Seriously, who the heck put their stinkin’ dogs in my mini-van?!

Um. Yeah. Not my mini-van.

It’s a bit terrifying how long it took to realize my mistake.

No one in the van was happy…and somebody definitely peed a little.

Here’s the deal: Don’t climb into someone else’s mini-van uninvited. It doesn’t matter how much it looks like yours. Same goes for our lives. Someone may appear to have a similar life, outlook, circumstance, parenting triumph or woe – but until you’ve entered in, you’ve no clue what’s really going on inside.

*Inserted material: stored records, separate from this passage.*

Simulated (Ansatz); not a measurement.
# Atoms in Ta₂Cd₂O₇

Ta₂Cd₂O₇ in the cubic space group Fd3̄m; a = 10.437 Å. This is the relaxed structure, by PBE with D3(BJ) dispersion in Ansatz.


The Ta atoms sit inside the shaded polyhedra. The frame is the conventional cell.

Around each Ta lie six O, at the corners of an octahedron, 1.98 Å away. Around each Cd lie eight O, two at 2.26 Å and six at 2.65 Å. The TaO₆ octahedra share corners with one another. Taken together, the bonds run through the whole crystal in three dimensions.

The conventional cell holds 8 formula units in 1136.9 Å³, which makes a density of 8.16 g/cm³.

Never assume. It’s a waste of time. And don’t barge in. It’s too risky.

Wait to be invited.

This can be so tricky. Especially if the door of their life appears wide open.  Dusty goldfish are pouring out, the leaking juice box under the backpack has puddled next to a runaway credit card. You just want to offering a suggestion…right?! Stop. There could be some snarling teeth in there. Someone’s going to get hurt.

I can’t tell you how many friendships in my life have been strained because we’ve felt judged by one another.  It makes all of us shut down and pull away. Ask yourself two questions:

  1. Have I established mutual trust with this person?

If you haven’t known this person long, and you get all up in their business, it can feel like judgement. It may not be your heart! But remember, they don’t trust you yet. It’s not fair to expect them to know your intentions. Be wise and hold your tongue. But love them like crazy. Be a constant in their life.

  1. Has this person indicated they want your opinion?

I have friends who I know don’t want my opinion- even though they love and trust me. Bummer is, I’m still prone to give it. We’ve got to know our audience y’all.  It’s hard for this Italian/Irish girl to shut it down! I’m learning at the speed of molasses – I need to discipline myself in this area.

Does your friend let her kids watch rated R movies at the age of nine…guess what?!

That’s not your mini-van!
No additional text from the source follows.